When the sun comes up and a mist is in the air and the whole sky is brilliant, then from a natural fountain the rainbow is born, stretching forth in an enormous arc.
But it fears the people of earth; their faces are much too lively, and it draws itself back though the sky like a braided rope of many colors.
There were once some little boys who set out to find its feet. But its toes are made of crystal and it always hides them. So the little boys were unable to find what they were looking for and they threw stones at the rainbow.
When the rainbow enters the body of a man or woman, then the person becomes gravely ill. But the sick person will be cured if he unravels a ball of yarn made of seven colors.
~ From Black Rainbow – Legends of the Incas and Myths of Ancient Peru edited/translated by John Bierhorst
I went to the library the other day and got some books. Lots of books actually, one from which the story above is transcribed. That one is called Black Rainbow – Legends of the Incas and Myths of Ancient Peru, edited and translated by John Bierhosrst.

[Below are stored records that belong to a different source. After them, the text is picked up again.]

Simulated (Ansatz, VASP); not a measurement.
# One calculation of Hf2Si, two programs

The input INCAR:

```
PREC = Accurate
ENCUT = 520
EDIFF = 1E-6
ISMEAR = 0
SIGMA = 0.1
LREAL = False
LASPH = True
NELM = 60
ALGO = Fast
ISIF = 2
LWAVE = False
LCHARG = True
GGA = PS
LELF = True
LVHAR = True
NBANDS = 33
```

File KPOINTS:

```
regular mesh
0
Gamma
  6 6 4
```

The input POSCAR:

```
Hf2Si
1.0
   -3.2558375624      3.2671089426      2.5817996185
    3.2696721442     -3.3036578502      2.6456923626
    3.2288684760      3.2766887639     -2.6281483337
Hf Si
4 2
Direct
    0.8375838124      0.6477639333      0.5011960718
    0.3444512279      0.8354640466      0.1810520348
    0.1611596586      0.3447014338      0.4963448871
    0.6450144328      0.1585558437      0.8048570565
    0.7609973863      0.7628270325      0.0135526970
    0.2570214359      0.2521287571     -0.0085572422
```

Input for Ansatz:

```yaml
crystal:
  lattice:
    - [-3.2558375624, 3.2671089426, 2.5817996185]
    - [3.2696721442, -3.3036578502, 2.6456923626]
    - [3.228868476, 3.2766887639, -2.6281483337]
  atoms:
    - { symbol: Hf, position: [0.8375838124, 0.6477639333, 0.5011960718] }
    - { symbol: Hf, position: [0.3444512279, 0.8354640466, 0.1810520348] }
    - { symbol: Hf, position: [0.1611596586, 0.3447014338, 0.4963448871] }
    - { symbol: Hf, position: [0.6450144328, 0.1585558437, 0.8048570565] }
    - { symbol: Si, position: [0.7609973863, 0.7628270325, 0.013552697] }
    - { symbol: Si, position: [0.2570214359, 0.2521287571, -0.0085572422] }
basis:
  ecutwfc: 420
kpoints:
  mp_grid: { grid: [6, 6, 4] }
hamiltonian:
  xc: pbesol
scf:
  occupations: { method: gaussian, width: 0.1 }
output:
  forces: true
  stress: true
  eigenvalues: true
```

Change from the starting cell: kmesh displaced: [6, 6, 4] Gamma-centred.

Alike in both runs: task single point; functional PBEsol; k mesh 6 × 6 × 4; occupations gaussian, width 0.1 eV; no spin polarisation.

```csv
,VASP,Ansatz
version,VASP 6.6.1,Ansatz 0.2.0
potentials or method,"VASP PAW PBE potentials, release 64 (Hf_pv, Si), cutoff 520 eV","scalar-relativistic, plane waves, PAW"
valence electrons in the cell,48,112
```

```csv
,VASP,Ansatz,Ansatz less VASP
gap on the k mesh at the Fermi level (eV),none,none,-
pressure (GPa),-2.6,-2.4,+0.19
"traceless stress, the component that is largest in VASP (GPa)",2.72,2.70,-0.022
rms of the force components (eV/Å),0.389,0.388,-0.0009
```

After thumbing through Black Rainbow, and the tales presented therein, I have come away with a foul-taste.
Humanity is amazingly sexist and racist. I had a hard time finding a tale in Black Rainbow that didn’t offend me. Even the one above has a line that had me do a double take.
So the little boys were unable to find what they were looking for and they threw stones at the rainbow.
The kids threw rocks! Because they didn’t get their way, because they were denied the rainbow’s feet.
And you think your kids are spoiled?
Like folklore found throughout the world, our inherent bias shine through our stories. We can not hide our selfishness, bitterness, and outright ignorance.
But there is also truth.
Whether I like it or not, a rainbow is tantalizing. And had I chased a rainbow only to be disappointed time after time, I probably would have thrown rocks, too.
One thing that struck me about The Rainbow is that it has toes made of crystals. Like the pot of gold at the end of the rainbow in Irish tales, so too had the native Peruvians a notion that rainbows held some sort of treasure.
I suppose, we all want to think there is a hidden cache of wealth somewhere there isn’t.
Are there aspects to this simple tale that appeals to you? Does it remind you of other myths or legends about rainbows?